Capital market watchdog SEBI is probing at least three large global banks and many Indian companies for alleged round tripping of funds by way of multi-layered transactions.
New Delhi: Capital market watchdog SEBI is probing at least three large global banks and many Indian companies for alleged round tripping of funds by way of multi-layered transactions.
The Securities and Exchange Board of India (SEBI), which has been looking into the matter since late 2013, has issued show-cause notices to companies, sources said.
Swiss banking majors UBS and Credit Suisse as well as British financial services giant HSBC are also believed to have come under SEBI's scanner, they added.
A senior official declined to identify the entities being probed, saying it could come in the way of investigations.
He also said irregularities have been noticed in the share prices of 15-20 companies and it is not necessary that the firms or their promoters are involved in wrongdoing.
He noted that not all names reported in the media are correct and there are many more that are under the scanner.
Some portfolio managers at some banks, which have a significant presence in the Indian financial markets, could have helped clients route money back into the country as foreign funds using investment vehicles across jurisdictions.
"UBS does not comment on market speculation or rumour and, in any case, considers all correspondence with the regulators confidential," Hong Kong-based spokesman Mark Panday said.
Credit Suisse declined to comment, saying the matter is market speculation. An HSBC India spokesperson declined to comment.
The regulator feels some promoters may have been involved in such practices to boost share prices of their companies by showing a strong FII interest, sources said.
SEBI is coordinating with regulators and agencies in India and abroad in this case, where some well-known companies and industrialists are suspected to be involved, they added.
According to sources, while the banks may not have been directly involved, their employees may have dealt with the clients without keeping the banks in the loop.

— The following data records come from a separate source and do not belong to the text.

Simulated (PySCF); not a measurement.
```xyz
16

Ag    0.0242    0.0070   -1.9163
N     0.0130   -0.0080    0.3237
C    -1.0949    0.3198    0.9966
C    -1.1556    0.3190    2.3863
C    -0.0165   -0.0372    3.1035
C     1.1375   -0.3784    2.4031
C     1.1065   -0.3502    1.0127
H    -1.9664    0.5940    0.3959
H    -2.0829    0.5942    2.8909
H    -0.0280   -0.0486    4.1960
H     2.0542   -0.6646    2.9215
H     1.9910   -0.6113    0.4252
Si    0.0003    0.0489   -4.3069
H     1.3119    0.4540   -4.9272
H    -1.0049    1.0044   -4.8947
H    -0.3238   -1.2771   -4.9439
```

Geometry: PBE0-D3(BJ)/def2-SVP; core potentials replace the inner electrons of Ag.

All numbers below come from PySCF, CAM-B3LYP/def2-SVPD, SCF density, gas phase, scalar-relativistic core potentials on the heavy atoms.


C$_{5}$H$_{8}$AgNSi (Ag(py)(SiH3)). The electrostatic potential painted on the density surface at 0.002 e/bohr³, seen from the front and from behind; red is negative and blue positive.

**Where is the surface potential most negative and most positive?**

SEBI is also looking at the possible use of Protected Cell Companies (PCCs) from Mauritius, British Virgin Islands, Cayman Islands and Seychelles for alleged round-tripping of funds back into the capital market in the form of foreign institutional investor and overseas venture capital money.
In 2010, SEBI had barred PCCs from investing in Indian markets through foreign institutional investors after it came across instances where these entities were used to route money back into the markets as FII funds.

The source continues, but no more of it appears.